Generate GitLab CI pipeline configurations with stages and jobs. Part of the DevTools Surf developer suite. Browse more tools in the DevOps / CI-CD collection.
Use Cases
Generate multi-stage pipelines (build → test → deploy) with environment-specific deployment gates.
Create pipelines with parallel test matrix jobs for multiple language versions or databases.
Set up scheduled pipeline triggers for nightly builds or weekly security scans.
Generate include directives to split a large .gitlab-ci.yml into per-team component files.
Tips
Use 'extends:' to inherit job templates and keep stage definitions DRY across a large .gitlab-ci.yml.
Set 'interruptible: true' on long jobs so GitLab cancels redundant pipeline runs when a new push arrives on the same branch.
Use 'rules:' instead of deprecated 'only:/except:' — rules give finer control over when jobs trigger and support complex boolean expressions.
Fun Facts
GitLab CI was introduced in GitLab 8.0 in 2015, making it the first major git hosting platform to bundle CI/CD natively — GitHub Actions didn't arrive until 2018.
GitLab's YAML configuration format supports anchors (&) and merge keys (<<: *) from the YAML 1.1 spec, which let developers share job templates without GitLab-specific 'extends:' — a trick predating the extends keyword by several years.
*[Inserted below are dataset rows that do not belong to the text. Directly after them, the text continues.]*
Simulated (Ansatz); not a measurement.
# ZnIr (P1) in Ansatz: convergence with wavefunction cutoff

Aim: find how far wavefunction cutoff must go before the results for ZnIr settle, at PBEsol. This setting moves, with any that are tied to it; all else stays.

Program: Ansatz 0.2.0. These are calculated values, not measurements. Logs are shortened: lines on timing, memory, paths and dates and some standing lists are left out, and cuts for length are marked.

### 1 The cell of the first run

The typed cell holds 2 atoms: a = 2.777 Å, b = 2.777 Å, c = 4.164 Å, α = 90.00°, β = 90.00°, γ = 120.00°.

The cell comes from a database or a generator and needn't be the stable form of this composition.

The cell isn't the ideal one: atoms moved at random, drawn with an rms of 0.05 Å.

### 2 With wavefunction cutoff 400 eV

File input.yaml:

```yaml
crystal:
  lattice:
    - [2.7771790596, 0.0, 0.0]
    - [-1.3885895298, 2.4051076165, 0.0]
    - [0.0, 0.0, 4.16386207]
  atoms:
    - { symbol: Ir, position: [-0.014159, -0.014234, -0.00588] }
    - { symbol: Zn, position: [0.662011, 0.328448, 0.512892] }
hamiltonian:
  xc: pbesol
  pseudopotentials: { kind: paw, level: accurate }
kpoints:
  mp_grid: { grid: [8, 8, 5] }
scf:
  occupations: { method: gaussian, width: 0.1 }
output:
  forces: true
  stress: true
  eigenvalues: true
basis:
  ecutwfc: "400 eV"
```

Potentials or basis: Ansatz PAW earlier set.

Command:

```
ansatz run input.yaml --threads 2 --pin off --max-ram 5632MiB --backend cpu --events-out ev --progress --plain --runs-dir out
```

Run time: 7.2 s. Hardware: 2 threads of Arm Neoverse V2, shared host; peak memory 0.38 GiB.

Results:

GitLab Runners, the agents that execute CI jobs, support over 10 executor types including Docker, Kubernetes, shell, and VirtualBox, giving more flexibility than GitHub's hosted runners.
FAQ
What's the difference between stages and jobs?
Stages define the execution order (build runs before test, test before deploy). Jobs are the actual tasks. Multiple jobs in the same stage run in parallel.
How do I pass artifacts between stages?
Use 'artifacts: paths:' in the producing job and 'dependencies:' or 'needs:' in the consuming job. Artifacts are stored on the GitLab server and downloaded automatically.
Does it support GitLab's Dynamic Child Pipelines?
Yes — the generator can create a parent pipeline that triggers child pipelines from generated YAML, a pattern used for large monorepos to run only affected service pipelines.